Failed asylum-seeker families with children will be offered up to £40,000 to leave the country quickly or face being deported, Shabana Mahmood has announced.
As part of the home secretary’s immigration overhaul, a pilot scheme has been launched for 150 families who are living in migrant hotels, with offers already sent out.
The families will be offered £10,000 per member, capped at four per family, to leave the UK voluntarily. They will have seven days to reply, and if they do not take up the offer, the Home Office will attempt to forcibly remove them from the country.
Ms Mahmood told an event in Westminster on Thursday that the Home Office will launch a consultation on how to remove families with children legally, including considering how force can be used against children. If the pilot is successful, the government will extend it to all failed asylum-seeker families.
Officials say that the pilot scheme will offer value for money for the taxpayer, with the average family of three costing around £158,000 to house in an asylum hotel for a year.
But charities and campaigners warned that detaining young children, even for short periods, would be “traumatising”, and said the plans risk creating “chaos rather than control”. Reform UK likened Labour’s plans to “offering up a £40,000 prize to those who break in”, while Green Party leader Zack Polanksi said Ms Mahmood was “desperate” and that her plans were “dangerous”.
Imran Hussain, a director at the Refugee Council, said the seven-day ultimatum would not encourage families to engage with the process. He said: “Giving families just seven days to decide whether to uproot their children’s lives, often without access to proper legal advice, risks creating chaos rather than control. Many families simply do not feel safe to return to their countries of origin. And nobody wants to see distressed children detained and forced onto deportation flights.
“Families are far more likely to engage if given proper time, support and legal advice – making it more effective, and better value for the taxpayer.”
Kamena Dorling, director of policy at Helen Bamber Foundation Group, said: “Reintroducing child detention and imposing forced destitution to coerce families to leave the UK has already been proven ineffective and will cause significant harm.”
Dr Ilona Pinter, a researcher at the London School of Economics studying families in the asylum system, said financial incentives would “create further animosity and stoke resentment against families seeking safety”. She added: “Forced removals are expensive for the Home Office, so it would prefer families to leave without the need for detention and enforcement action. But ultimately, if families do not feel safe returning to their country of origin, they will not take [up the offer of] this scheme.”
Children can only be held in immigration detention with their families for up to 72 hours, or for seven days with ministerial approval.

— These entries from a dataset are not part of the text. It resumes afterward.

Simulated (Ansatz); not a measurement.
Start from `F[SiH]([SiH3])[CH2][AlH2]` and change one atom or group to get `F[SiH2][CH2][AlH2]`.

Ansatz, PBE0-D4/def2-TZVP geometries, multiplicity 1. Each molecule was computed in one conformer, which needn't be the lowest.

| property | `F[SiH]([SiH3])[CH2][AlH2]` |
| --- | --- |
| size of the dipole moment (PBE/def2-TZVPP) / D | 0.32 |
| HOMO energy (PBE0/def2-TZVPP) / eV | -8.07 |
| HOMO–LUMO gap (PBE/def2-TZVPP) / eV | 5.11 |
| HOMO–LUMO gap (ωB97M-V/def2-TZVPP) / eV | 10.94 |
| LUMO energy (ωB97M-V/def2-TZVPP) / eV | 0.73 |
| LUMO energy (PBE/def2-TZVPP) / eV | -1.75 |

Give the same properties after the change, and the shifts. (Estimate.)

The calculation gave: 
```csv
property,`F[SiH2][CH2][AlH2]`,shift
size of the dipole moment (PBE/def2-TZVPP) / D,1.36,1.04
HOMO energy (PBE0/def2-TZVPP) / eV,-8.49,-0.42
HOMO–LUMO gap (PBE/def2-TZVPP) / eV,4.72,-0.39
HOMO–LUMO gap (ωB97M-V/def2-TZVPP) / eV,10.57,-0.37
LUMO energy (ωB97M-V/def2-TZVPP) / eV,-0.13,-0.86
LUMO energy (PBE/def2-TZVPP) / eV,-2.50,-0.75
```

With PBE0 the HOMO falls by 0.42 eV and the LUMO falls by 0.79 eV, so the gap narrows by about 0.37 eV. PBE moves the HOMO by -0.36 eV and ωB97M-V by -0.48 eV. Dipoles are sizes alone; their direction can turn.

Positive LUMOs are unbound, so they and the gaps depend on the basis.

The Home Office does not know how many failed asylum-seeking families are being housed in migrant hotels. The Independent revealed last year that the UK had paid migrants a total of £53m to leave the country between 2021 and 2024.
Under current policy, migrants can receive up to £3,000 as an incentive to return home as part of what are known as “assisted returns”.
On whether the pilot payments act as a draw to the UK, a Home Office source said: “Our intelligence shows people-smugglers charge between £15,000 and £35,000 per illegal migrant. As a result, the pilot to pay them to leave cannot act as a pull factor, because it costs more to get here in the first place.”
The home secretary made the case for her wide-ranging immigration reforms at an event held by centre-left think tank the Institute for Public Policy Research, saying that Labour would tread the line between Nigel Farage’s “nightmare [of] pulling up the drawbridge and shutting out the world” and the Green Party’s “fairytale of open borders”.
Ms Mahmood faces a backbench revolt over the plans, which include making refugee status temporary and subject to review every 30 months for those granted asylum in the UK. She is also proposing making permanent settlement rights much harder to obtain in the UK, extending the length of the pathway from five years to 10, and has proposed scrapping the 10-year long route to residency, a route used by people who have spent 10 or more years in Britain legally.
The changes on settlement are subject to a consultation that closed to submissions in February, with its conclusions yet to be announced.
Ms Mahmood said her party’s identity is being “bitterly” contested, but insisted that Labour values are at the heart of her “firm but fair” migration reforms.
She also committed to a student refugee visa route opening in 2027, but announced an immediate suspension of study visas for individuals from Afghanistan, Cameroon, Myanmar and Sudan.